A man came into the shop and told me that he is reading Henry Miller as an experiment. That he was documenting his own reading as a history of his own reading and so far it was amazingly erratic.
His little girl said: ohhhhh is Henry here?
A young man said: I am going to read the Harvard Classics. The whole lot, all 51 books, I saw them in a list and they are all very important: He was pushing a pram with an infant daughter beaming from inside, watching as he found a copy of The Pilgrim’s Progress and Charles Darwin’s The Origin of Species.
He was hoping to get His Autobiography by Abraham Lincoln as this is the first one in the list but was content with the others instead. He angled the pram out expertly, his books stacked on the top along with a copy of Possum Magic, the first volume of Baby’s Harvard Classics.

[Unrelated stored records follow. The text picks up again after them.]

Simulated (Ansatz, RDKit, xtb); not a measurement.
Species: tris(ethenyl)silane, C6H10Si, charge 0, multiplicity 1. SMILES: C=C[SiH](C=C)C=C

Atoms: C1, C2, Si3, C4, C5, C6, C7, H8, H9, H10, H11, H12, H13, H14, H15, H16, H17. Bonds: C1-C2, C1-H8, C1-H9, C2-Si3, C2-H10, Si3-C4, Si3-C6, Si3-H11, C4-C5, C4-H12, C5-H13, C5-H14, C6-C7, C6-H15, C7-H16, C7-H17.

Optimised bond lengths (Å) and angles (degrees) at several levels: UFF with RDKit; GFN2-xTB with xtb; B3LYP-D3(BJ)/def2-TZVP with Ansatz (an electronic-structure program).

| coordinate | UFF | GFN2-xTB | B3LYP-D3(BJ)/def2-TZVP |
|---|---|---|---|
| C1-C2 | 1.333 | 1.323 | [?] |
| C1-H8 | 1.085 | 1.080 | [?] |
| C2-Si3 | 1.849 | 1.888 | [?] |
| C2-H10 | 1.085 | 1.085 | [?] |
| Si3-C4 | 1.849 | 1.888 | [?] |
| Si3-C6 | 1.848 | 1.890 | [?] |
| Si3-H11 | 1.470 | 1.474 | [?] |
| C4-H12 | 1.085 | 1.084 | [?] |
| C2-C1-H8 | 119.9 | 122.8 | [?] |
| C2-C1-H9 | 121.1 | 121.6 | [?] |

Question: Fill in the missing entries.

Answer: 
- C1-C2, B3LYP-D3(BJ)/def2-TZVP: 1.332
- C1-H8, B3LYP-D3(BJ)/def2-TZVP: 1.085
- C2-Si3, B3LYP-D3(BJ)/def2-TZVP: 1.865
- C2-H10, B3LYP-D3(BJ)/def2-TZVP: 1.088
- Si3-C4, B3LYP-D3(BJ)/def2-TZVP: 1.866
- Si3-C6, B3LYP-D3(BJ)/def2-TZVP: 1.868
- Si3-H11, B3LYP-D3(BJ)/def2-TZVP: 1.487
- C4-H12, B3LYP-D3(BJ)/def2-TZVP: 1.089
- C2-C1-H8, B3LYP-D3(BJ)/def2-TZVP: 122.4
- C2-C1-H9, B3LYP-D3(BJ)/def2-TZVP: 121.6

An old lady came in with her friend and saw me drinking from a water bottle. One of them asked me if it was a gin and tonic.
But I had to tell her that it was just water.
She said that the river in The Wind and the Willows was just water too…
It is September but visitors are already thinking about Christmas, they argue over books, intending to gift them to that family member or this family member. One boy said: dad, don’t get it, that book is shit. He won’t want it.
A lady bought two Asterix books, one for each grandchild. She was laughing and laughing, she said that Asterix is just so funny.
Another old lady tells me that motorcycles should not be allowed in Strathalbyn anymore.
The steam train comes in, the bakery is busy, the street is warm, three young boys pass the window with skate boards on their heads. There is an altercation between small dogs tied up outside and the owner comes in and tells me that he wished he had not brought the bloody dogs down the street, but his wife makes him. And have I got a copy of Spartan Gold by Clive Cussler?